Gold can be bought in different ways. You have 7 options –You can buy-
1) Gold jewellery.
2) Bullion bars from jewelers that are part of the world gold council.
3) Gold coins issued by various banks.
4) Gold exchange traded funds.
5) Equity based gold funds.
7) Take positions in Gold futures and profit from the price movement.
The first three options are about buying gold physically. If you have bought Gold jewellery, we are sorry to say that it’s not a right move from the investment point of view because, you would have paid an additional of 5%-30% of it’s value as making charges depending upon the design and some money on precious stones used in them. These stones are valueless and do not appreciate unless it’s a piece of diamond. Making charges paid is also a waste of money. Banks charge around 5% premium for coins sold through them. Bullion bars /coins bought through WGC networked jewellers may be the better option here since; they generally sell gold for a 2% or 3% premium. So if you want to hold gold physically, it would be better to buy it from WGC networked jewellers since they are the cheapest option.
Now, physical holding of gold risky since it is prone to loss by theft / fire or such other accidents. To protect from such losses, you will have to insure it and that will be an additional annual cost to be incurred until you sell it off. The purity of gold sold by jewellers is an issue that’s hard to crack. Again, it may be impractical to store it physically beyond a certain limit and in the case of an emergency if you go to a jewellery to sell your gold, they might not accept it straight away.

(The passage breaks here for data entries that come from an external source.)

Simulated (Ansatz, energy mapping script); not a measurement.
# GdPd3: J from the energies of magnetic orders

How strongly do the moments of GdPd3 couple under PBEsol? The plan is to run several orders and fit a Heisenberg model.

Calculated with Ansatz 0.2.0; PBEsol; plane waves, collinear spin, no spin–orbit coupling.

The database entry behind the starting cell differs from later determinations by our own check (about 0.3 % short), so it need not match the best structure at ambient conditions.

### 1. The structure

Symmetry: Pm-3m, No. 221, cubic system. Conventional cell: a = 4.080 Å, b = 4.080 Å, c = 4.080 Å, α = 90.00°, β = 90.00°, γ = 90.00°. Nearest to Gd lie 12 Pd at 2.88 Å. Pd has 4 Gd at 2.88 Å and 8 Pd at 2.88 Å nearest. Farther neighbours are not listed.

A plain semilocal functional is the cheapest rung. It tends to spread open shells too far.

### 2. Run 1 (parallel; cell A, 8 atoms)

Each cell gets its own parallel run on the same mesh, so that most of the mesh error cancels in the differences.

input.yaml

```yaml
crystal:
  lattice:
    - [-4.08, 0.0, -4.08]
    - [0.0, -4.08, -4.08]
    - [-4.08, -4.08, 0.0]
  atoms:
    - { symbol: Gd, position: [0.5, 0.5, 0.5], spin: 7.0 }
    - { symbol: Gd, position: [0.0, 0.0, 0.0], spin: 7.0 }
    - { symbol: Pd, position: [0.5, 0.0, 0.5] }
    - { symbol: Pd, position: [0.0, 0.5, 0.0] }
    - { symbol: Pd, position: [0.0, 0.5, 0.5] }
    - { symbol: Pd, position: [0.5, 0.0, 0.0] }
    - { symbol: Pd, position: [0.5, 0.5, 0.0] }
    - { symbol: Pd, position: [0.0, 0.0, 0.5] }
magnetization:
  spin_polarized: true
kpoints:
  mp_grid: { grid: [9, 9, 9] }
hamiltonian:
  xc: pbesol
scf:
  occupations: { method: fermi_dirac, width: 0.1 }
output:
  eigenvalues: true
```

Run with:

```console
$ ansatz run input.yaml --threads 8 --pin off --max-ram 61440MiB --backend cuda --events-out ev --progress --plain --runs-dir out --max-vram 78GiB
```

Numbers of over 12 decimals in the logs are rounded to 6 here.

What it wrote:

After reading the above paragraph, if you think that storing gold physically is not practical, you have the last four options – Gold ETF, equity based gold funds, e-gold and futures positions in gold.
Gold ETF is nothing but mutual fund schemes that invest only in gold. One unit would roughly equal one gram of gold. These funds are managed by asset management houses. If you don’t want investment houses to get involved, you can directly purchase e-gold launched by the national spot exchange. In both the cases, you will be holding gold in electronic format – just like investment in stocks.All you need is a demat account.
One more category of electronic gold is equity based gold funds. Equity based gold fund are basically mutual fund schemes launched by asset management companies. They do not invest directly in gold (when fund houses launch direct investment in gold, they are called gold ETFs) instead, they invest in stocks of companies that are engaged in mining, extraction and trading of gold.
The last option – taking positions in gold futures – is a risky game. All the negatives and positives of derivative instruments are relevant here also. It’s would work if you can reasonably predict the price movement of gold in the short term. It’s basically speculation (or trading, if you want to call like that) and cannot be brought under the ‘investment’ category.